The fascinating discussion covered the complexities and influences the sporting world has on society as a whole. A must watch for those with a passion for sport, activism or just a general insight to this impactful industry.

About the panel

The event consisted of four guest panellists touching on their passion and experiences within the sporting industries.

Mike Peters, the CEO of the International Paralympic Committee who spoke on his professional experiences and his ever-returning passion into the sports industry. Peters is a two-time Paralympian who captained the US seven-a-side football team at the Atlanta 1996 and Athens 2004 Games. During the 1990s and early 2000s, Peters balanced his career as a soccer 7-a-side player alongside earning a catalogue of academic degrees: a bachelor’s in 1992, a master’s in 1995, a Ph.D. in 2001 and then a law degree in 2009. Deeply passionate about Para sport, diversity and inclusion, Peters has volunteered on national and international governance committees for more than 12 years. During this time, he served for six years on the United States Olympic and Paralympic Committee’s (USOPC) Athletes Advisory Council and was an appointed member of the six-person IPC’s Legal and Ethics Committee. He also served as Lecturer at the University of Washington and as a Legal Officer for the IPC during the London 2012 Paralympic Games. Peters delved into his personal journey and examples his transition from Para sport into the professional world and the challenges this transition poses to Paralympians.

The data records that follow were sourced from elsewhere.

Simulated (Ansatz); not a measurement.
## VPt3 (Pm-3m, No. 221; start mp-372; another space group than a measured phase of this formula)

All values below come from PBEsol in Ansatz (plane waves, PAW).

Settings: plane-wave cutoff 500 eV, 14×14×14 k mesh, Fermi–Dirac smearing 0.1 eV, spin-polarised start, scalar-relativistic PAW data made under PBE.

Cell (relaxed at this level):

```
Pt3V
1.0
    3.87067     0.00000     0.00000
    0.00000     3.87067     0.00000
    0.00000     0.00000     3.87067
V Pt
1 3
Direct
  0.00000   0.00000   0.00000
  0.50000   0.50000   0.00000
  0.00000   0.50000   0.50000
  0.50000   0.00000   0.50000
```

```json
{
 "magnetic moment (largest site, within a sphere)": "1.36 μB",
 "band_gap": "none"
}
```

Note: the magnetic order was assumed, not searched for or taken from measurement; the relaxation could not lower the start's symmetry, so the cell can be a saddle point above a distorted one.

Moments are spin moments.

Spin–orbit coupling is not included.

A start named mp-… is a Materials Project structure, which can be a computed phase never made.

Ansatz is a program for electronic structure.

"As a Paralympic athlete, I witnessed first-hand the ability of the Paralympic Movement to change lives and communities, it is the privilege of my professional life to lead the IPC."

Vladyslava Kravchenko is a Paralympian and the current Chairperson of Malta Paralympic Athletes’ Council and the first female swimmer to represent Malta at the Paralympic Games since 1980. She represented the island at the Paralympic Games in Rio de Janeiro in 2016. In 2013, Kravchenko was named Malta’s para-athlete of the year and in 2017 she was awarded the Queen’s Young Leaders Award in recognition of her work to promote disability sports.

"Swimming at first was part of my rehabilitation process and helped me get stronger after a number of operations. In the water I felt free and strong again and loved it so much that I decided to take it up professionally."

Bobby Kasanga founded the Hackney Wick Football Club in 2015; Hackney’s first ever semi-professional football club in nearly a century. Not your average football club, the ethos is based on community engagement, uniting the local diverse groups as well as battling peer pressure and tackling gang influences. The club do this by offering educational workshops, sporting opportunities, mentoring and access to work opportunities, which actively engage with those already involved in gangs, or those on-the-brink of gang life. Kasanga speaks on his passion for sport and his personal journey. At a younger age Kasanga fell into a bad crowd and as result was sentenced to an eight-year imprisonment. During his incarceration, Kasanga wrote two novels (published in 2014 and 2015) and also studied for a degree in criminology and social policy. Whilst studying he identified there were underlying factors through social impacts and the surrounding influences that attributed to his previous behaviour. Primarily the lack of positive male role models, lack of opportunities and closure and abolishment of youth activities. Meeting many talented people in prison was inspirational to Kasanga and shortly after his release from prison in February 2015 he started Hackney Wick Football Club which now engages up to local 230 people every week and has hosted The Hackney Cup for Health which attracts 500 people annually.

"Football is always the thing I dreamed about doing, but I got caught up in the wrong crowd. When I was inside, I saw football was the thing that got everyone together because they all wanted to be involved”.

Will Roberts is the Chief Operating Officer of the Youths Sports Trust which enables young people to harness the power of sport, physical activity and PE to increase chances through improved wellbeing, healthier lifestyles and greater attainment. The Trust reaches around 20,000 schools across the UK and operates on a local, national and global level. Having previously led the development of the School Games National Finals since 2007, Roberts has considerable experience in the development of sporting opportunities for young people through competitive sport, coaching and volunteering, and for talented young people. Roberts is responsible for ensuring the effective and efficient delivery of the development programmes for young people. This includes the large-scale national programmes which reach hundreds of thousands of young people each year, through to the small scale highly focussed piece of development work and our range of national camps. In this role, Roberts also plays a key part in managing relationships with a number of major public and private sector partners in sport.